UPDATED 12:00 EDT / JUNE 05 2018

BIG DATA

Databricks platform updates speed up AI and machine learning workloads

Big-data analytics company Databricks Inc. is sharpening its focus on artificial intelligence workloads, announcing today a major update to its Unified Analytics Platform that should help to unlock the siloed data needed to power these workloads and simplify machine learning processes.

Databricks said it has identified some of the major problems that prevent organizations from successfully innovating with AI technologies.

”We’re at the cusp of the machine learning revolution, and we’re seeing a lot more companies getting down to doing project,” Databricks co-founder and Chief Executive Ali Ghodsi (pictured) said in an interview with SiliconANGLE. As a result, he said, they need tools to making it much easier to do machine learning at large scale, without having to hire very scarce and expensive data scientists.

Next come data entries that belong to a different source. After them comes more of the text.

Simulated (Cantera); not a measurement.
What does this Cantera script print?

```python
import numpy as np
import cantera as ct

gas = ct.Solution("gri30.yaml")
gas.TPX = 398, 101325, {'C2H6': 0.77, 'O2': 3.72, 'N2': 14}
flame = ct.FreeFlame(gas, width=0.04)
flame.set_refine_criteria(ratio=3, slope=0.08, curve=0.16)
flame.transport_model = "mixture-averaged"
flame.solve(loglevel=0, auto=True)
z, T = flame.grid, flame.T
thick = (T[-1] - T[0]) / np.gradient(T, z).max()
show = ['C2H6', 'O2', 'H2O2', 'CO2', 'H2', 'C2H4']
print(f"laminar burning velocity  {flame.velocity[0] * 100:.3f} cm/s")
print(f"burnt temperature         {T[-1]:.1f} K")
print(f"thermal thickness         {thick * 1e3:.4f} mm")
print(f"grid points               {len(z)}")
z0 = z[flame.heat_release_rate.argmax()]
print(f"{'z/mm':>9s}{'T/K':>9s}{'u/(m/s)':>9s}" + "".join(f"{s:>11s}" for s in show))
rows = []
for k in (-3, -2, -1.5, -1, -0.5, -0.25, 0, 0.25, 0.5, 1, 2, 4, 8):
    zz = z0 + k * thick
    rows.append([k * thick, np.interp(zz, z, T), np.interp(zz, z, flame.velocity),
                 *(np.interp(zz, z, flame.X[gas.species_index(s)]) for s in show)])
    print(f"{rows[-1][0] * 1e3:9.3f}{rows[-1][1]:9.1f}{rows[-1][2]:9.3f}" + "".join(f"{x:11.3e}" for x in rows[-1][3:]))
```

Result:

Ghodsi said the problem is that enterprises are forced to use numerous disconnected tools to accomplish that. But the disparate tools create both organizational and technology silos resulting in friction that slows down the progress of AI projects.

“Organizations are being told to leverage AI, machine learning, and deep learning, but the current level of complexity in the space has never been higher,” said Mike Leone, senior analyst at Enterprise Strategy Group Inc. “Instead of churning out more one-off toolkits and frameworks to satisfy every specific use case, there is a growing need to simplify what is already available. This is especially important for those organizations just getting started or early in the adoption process.”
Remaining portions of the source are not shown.